Senate challenger says he has enough signatures to get on ballot as independent candidate

Senate challenger says he has enough signatures to get on ballot as independent candidate

Peter Hancock
Lawrence Journal-World

TOPEKA — Johnson County businessman Greg Orman announced Monday that he has gathered enough petition signatures to file as an independent candidate for U.S. Senate.

Kansas law requires people to gather signatures from at least 10,000 registered voters to run as an independent in a statewide election, and Orman said his campaign crossed that threshold Monday.

“We heard from over 10,000 voters that they wanted an option in November,” Orman said during a news conference on the steps of the Kansas Statehouse, where he was joined by his wife, Sybil, and more than a dozen supporters. “We heard from voters that they wanted to see something different, that they wanted problem solving and not partisanship.”

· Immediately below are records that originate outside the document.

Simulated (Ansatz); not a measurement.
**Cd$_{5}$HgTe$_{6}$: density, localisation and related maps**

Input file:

If the petitions are verified, Orman will face the winners of the Republican and Democratic primaries, which are being held next Tuesday, Aug. 5. On the GOP side, three-term incumbent Pat Roberts is facing a Tea Party challenge from Johnson County radiologist Milton Wolf. And on the Democratic side, Shawnee County District Attorney Chad Taylor is running against Lawrence attorney Patrick Wiesner.

But Orman said he thinks the election will boil down to a “two-horse race” between himself and the winner of the Republican primary.

Kansas has not elected a Democrat to the Senate since 1932. It has never elected an independent candidate to the Senate.

If elected, Orman said he will caucus with whichever party holds a majority in the Senate, and if neither party wins a majority this year, he would caucus with “whichever party is willing to honestly address the problems that the United States has.”

Democrats currently hold an effective 10-seat majority, with 53 elected Democrats and two independents who caucus with them, and 45 Republicans. But some analysts say the GOP stands a reasonable chance of taking control in November.

Responding to questions, Orman gave few specifics about the policies he would pursue if he’s elected.

Asked about the health reform law known as the Affordable Care Act, or Obamacare, Orman said: “We had a health care affordability crisis before the Affordable Care Act, and we have a health care affordability crisis today.”

And when asked if he favored repealing the law entirely, as many Republicans do, he said: “I think we need to solve the underlying problems of health care affordability.”

On the subject of immigration reform, Orman said: “Immi.gration is another example of what’s wrong with Washington.”

“I think for immigration reform to work, it needs to be tough, fair and practical,” he said. “And what that means is I think we need to first secure the border. And while we’re making progress with that, we’re not quite there. But then it’s also got to be fair to taxpayers, and what I mean by that is, if you’re in this country and you’re undocumented, I think you should have to register with ICE (Immigration and Customs Enforcement Service).”

“I think you should have to pay a fine or perform community service in acknowledgement that you’ve broken one of our laws. I think you need to hold down a job, pay taxes, obey our laws, learn English, and ultimately, if you want to get in line, there’s a system to allow you to get in line to become a citizen,” he said.

Orman, who lives in Olathe, is an investor with the private equity firm Denali Partners LLC, which he co-founded in 2004. He graduated from Princeton University in 1991 with a degree in economics.

In 1992, he and his wife founded Environmental Light Concepts, or ELC, which designs and installs energy efficient lighting systems for commercial and industrial companies. In 1996, he sold 70 percent of the company to Kansas City Power and Light.